Pianist Charles Richard-Hamelin and violinist Andrew Wan

November 26, 2018. As winter approaches, what you may want on cold days and nights is something cozy, beautiful and satisfying. Look no further, because Beethoven — yes, cozy Beethoven — is here! 

Just out on the Analekta label, Beethoven’s Opus 30 Sonatas, as rendered by violinist Andrew Wan and pianist Charles Richard-Hamelin, show Beethoven at his most intimate and charming. This is a new recording you’ll want to cozy up to, and, if you’re like us, listen to again and again.

 

Beethoven wrote his three Sonatas for Piano and Violin, Opus 30, in 1802. This was the year that, despite outward success, his inner despair over his increasing deafness threatened to mentally unhinge him. His doctor prescribed a summer respite in the countryside, at Heiligenstadt, outside Vienna. Here he wrote the famous Heiligenstadt Testament, a letter he addressed to his brothers but never sent, in which he said that the only thing that was preventing him from committing suicide was his art, his need to express all that he had inside him, through music.
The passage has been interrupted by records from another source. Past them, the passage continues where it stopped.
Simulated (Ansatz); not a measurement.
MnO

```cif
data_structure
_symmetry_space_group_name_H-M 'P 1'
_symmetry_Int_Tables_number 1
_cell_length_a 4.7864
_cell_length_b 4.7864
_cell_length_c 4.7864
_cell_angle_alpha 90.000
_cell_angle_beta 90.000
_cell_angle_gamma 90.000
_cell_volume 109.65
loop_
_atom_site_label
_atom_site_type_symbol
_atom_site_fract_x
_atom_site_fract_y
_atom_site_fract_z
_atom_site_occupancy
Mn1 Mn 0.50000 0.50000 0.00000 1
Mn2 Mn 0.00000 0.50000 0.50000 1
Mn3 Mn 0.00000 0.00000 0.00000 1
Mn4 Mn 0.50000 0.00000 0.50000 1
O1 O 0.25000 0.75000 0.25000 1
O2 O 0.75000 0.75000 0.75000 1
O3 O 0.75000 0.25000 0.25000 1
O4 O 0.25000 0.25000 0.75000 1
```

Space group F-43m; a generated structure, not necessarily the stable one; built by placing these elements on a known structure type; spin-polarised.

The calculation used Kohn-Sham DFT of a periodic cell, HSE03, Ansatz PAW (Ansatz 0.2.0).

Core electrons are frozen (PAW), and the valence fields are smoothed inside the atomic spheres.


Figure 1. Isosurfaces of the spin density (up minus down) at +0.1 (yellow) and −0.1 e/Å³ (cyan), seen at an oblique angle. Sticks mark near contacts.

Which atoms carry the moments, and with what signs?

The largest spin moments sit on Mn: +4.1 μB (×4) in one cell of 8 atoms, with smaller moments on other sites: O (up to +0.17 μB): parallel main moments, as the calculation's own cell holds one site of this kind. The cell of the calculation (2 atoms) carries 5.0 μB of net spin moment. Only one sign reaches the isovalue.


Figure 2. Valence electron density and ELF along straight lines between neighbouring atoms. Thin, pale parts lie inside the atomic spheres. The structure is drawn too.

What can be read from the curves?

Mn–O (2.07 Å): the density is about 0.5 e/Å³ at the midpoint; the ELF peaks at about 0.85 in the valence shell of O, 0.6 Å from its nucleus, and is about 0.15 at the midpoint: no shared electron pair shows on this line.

Here, at Heiligenstadt, he penned his Symphony No. 2, as well as these Opus 30 sonatas and other works. He returned to Vienna emotionally stronger. Scholars note that from this point forward, Beethoven left behind his earlier, more classical style, and entered into his middle, or heroic, compositional period.

The three sonatas of Opus 30 receive marvelous treatment from Wan and Hamelin. Wan is concertmaster of the Montreal Symphony, and his recordings of the Saint Saëns Violin Concertos with that ensemble are highly regarded. In this chamber music repertoire, his tone is warm and burnished, his intonation always on the mark. He is equally matched in delicate sensibility, fleet virtuosity, and elegant phrasing, in Quebecois pianist Hamelin. Together, the violin and piano sing. Wan and Hamelin bring out the lyricism of Sonata No. 6 in A major, Opus 30, No. 1, the tempestuousness of Sonata No. 7 in C minor, Opus 30, No. 2, and every touch of humor and earthiness in Sonata No. 8 in G major, Opus 30, No. 3.

 

Andrew Wan and Charles Richard-Hamelin plan to record Beethoven’s complete Sonatas for Piano and Violin. Their first installment will warm your soul as you wait with anticipation for Volume 2.